Now I am not implying that HSV is the female equivalent of RGB, but I think a pseudo scientific study on the internet has proven that men are distinctly worse at differenciating hues than women…

So let us take a look at HSV, because HSV knows its hues.

HSV – Hue Saturation Value

HSV is a cylindrical Color Space. Which means, that while in RGB we would say something is not red, not blue but a 1/1 green, in HSV we would say : 120° in Hue, a Saturation of 1 and a Value of 1.

Illustration 1: By Jacob Rus – Own work, CC BY-SA 3.0,

I am sure most of you, hadn’t I just mentioned a green color, and hadn’t I giveth thou this illustration of the HSV Cylinder, would have no clue that HSV(120°,1,1) is indeed a green.

However, the HSV way of representing colors is much more intuitive to people that actually understand colors, like artists!
You have to admit, it’s easier to say: „Hey, lets desaturate that a bit!“, instead of: „Hey, let’s add and subtract colors from this color, so we end up with a flatter distribution of the RGB components while maintaining the dominant component!“, which essentially is desaturation.

HSV was developed in 1970 and derives from the RGB Color-Space. Today you can see HSV in all it’s glory in many Color-Pickers and in Image Editing software.

Converting RGB to HSV and back

As I mentioned before, there are tims where RGB has to be HSV. For example if we want to interpolate between hues for a fancy image effect or apply darkening or oversaturation to images. Since HSV is based on RGB, color values can be converted back and forth between those two systems with relative ease. Let’s begin by converting RGB to HSV, first in theory, then in code.

Converting RGB to HSV always follows the same basic steps.

Step 1. Calculate necessary values

$Cmax = max(r,g,b)$ The most dominant color value

$Cmin = min(r,g,b)$ The least dominant color value

$\Delta = Cmax - Cmin$ The delta of those two.
Step 2. Calculating the V component (Value)

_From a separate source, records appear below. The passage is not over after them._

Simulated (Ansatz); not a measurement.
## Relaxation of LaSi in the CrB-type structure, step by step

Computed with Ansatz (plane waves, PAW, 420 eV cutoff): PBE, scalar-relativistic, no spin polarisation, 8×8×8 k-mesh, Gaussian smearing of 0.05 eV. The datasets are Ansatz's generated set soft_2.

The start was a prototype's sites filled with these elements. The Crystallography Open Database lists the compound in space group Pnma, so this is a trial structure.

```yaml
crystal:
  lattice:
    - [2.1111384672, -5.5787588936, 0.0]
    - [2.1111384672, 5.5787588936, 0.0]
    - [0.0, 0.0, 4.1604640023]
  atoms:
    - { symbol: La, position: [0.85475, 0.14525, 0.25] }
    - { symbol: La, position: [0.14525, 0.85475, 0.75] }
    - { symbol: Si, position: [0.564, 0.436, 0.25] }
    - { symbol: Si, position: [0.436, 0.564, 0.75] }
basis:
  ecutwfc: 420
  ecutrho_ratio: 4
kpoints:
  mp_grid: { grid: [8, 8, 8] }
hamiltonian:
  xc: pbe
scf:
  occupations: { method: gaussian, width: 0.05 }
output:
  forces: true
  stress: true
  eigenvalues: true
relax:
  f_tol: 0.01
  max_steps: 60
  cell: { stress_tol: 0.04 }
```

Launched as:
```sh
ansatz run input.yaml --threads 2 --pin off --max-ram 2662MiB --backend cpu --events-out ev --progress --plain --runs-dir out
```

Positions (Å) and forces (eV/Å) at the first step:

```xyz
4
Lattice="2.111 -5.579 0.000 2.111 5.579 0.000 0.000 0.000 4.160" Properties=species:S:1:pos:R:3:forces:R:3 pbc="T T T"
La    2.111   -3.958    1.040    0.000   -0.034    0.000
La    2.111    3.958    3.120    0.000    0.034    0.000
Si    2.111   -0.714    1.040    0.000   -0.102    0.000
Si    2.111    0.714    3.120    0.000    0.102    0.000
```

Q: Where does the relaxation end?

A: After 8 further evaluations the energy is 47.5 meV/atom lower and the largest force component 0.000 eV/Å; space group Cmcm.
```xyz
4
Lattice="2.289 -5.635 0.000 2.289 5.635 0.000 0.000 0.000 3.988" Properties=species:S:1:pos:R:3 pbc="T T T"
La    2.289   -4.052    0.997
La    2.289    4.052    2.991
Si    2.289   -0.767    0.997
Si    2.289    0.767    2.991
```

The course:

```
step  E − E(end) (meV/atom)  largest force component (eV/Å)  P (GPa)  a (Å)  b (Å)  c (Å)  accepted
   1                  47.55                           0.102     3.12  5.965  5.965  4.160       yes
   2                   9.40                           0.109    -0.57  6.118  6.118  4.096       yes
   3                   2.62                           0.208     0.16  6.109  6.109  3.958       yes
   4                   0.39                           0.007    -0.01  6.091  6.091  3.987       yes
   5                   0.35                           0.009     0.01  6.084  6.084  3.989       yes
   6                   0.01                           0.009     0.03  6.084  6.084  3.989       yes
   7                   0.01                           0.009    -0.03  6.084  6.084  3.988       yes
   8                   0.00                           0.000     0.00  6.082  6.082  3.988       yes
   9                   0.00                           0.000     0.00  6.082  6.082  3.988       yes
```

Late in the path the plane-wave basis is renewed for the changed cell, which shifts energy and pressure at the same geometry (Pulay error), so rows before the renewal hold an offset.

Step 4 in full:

The V Component is quite simply always equal to the most dominant color value.

$V=Cmax$
Step 3. Calculating the S component (Saturation)

The saturation is equal to the delta of the most and least dominant color divided by the most dominant color. However, if the most dominant color value is 0, which means we deal with the color black, S defaults to 0.

$s =\begin{Bmatrix} 0 & if Cmax = 0\\ \frac{\Delta }{Cmax} & if Cmax \neq 0 \end{Bmatrix}$

Step 4. Calculating the H component (Hue)

Illustration 2: By Jacob Rus [CC BY-SA 3.0 (https://creativecommons.org/licenses/by-sa/3.0) or GFDL (http://www.gnu.org/copyleft/fdl.html)], from Wikimedia Commons

Now comes the dicey part. Since the Hue value is denoted in degrees, we will have to somehow calculate at which angle our color resides. The common approach to this is to determine which color is the most dominant color and take it’s angle as an offset. ( Red = 0, Green = 120, Blue = 240 )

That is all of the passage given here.